Billion Secret Voters

Massive scale secret voting with on-chain results

Abstract

Can large scale voting be performed on-chain? Not with current technology. I have a solution. With ZK voting and a combination of naturally incentivized ZK counting, we can put the results on-chain, all feasible with today's technology. Multiple vote counters can scale up the speed of counting to an arbitrary multiple.

I use Aztec's Noir for generating ZK Plonk proofs. The ballots are distributed to each voter in form of Merkle Tree proofs. Voters produce proofs and nullifiers by running the Voting Prover. Interested vote counters (for the appropriate side) count the votes themselves by producing recursive incremental proofs of one-time counted votes. At any time, the current count (or the final one) can be verified on-chain and recorded.

This system allows for massive scalability as a hash function separates the voting population into multiple disjoint shards, which can be processed independently. The on-chain Smart Contract merely verifies the shards's proofs and tallies up the total number of votes.

Introduction

Imagine a country with large population, such as USA, India or China, trying to run a referendum, with timely results (almost real time) and the results cannot be corruptable. The results should be recorded on a blockchain, end even corrupt vote counters or on-chain recorders should not be able to influence the outcome. Let's throw one more thing: the votes should be private and no one should be able to discover how anyone voted. Is this possible? Yes - read on...

Fastest blockchain: At Solana's questionable claim of 65,000 TPS (theoretically 600,000 transfers / simplest transactions), for 1 billion voters to secretly vote, even with a single transaction each, it would completely overwhelm Solana for 4 days. In addition, these are not simple transactions, especially if we need to verify the anonymous votes on-chain. Looking at the size of the ZK verifiers, realistically, Solana may run for several months to complete the voting count for billion voters. And this is the fastest blockchain I know of today. And we haven't even counted the storage burden. Let's not even think of implementing this on Ethereum - the total amount of transactions to date are a few 100,000s. A billion votes would 10-fold the storage requirement and break most validators.

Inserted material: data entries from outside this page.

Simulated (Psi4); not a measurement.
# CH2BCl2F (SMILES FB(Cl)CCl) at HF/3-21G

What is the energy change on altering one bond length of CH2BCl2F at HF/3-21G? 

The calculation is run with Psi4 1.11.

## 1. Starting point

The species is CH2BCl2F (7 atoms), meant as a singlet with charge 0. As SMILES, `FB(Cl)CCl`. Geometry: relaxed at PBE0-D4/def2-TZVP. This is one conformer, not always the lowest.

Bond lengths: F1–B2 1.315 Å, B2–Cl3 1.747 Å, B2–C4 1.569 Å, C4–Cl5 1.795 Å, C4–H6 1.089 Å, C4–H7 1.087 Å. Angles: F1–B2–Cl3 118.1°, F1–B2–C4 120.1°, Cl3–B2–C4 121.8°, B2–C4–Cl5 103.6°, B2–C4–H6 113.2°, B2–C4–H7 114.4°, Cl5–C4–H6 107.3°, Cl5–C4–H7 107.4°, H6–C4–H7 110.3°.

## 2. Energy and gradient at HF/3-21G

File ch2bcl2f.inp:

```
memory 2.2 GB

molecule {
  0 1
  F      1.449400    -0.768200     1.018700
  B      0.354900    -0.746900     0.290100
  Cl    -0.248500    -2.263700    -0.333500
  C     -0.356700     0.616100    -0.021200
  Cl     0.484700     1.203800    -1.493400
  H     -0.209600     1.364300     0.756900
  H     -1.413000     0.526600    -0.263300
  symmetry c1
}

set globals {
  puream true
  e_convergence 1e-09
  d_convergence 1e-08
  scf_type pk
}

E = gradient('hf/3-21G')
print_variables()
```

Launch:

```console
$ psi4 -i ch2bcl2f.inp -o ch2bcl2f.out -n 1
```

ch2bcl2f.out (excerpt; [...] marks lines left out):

But this is possible. Here is how:

Protocol

I am using Zero Knowledge (ZK) proofs of voting. The proover is written in Noir. Then the votes are verified and counted by the interested party incrementally in a recursive manner. For each new count, a new proof of total votes so far is created by taking the previous count proof and the current vote proof, as well as a proof of single insertion of the new vote's nullifier into a Sparse Merkle Tree. Finally, the result is summarized into another proof which can be verified can be recorded on-chain. The Smart Contract records the new count after verifying the correctness of it's proof. The recording can be incremental, and in addition the counting can be split (sharded) among several parties, for arbitrary speed-up (scaling) of this process. The devil is in the details, so let's see how this works:

Election or Referendum Initialization

Upon initialization, the Organizer creates a Merkle Tree of all registered voters and distributes ballots to all registered voters in form of Merkle Paths of their EVM addresses (practically uniquely defining their public keys). But wait, the organizer can cheat by issuing extra ballots. To alleviate this they have to produce a ZK proof of inclusion for each ballot.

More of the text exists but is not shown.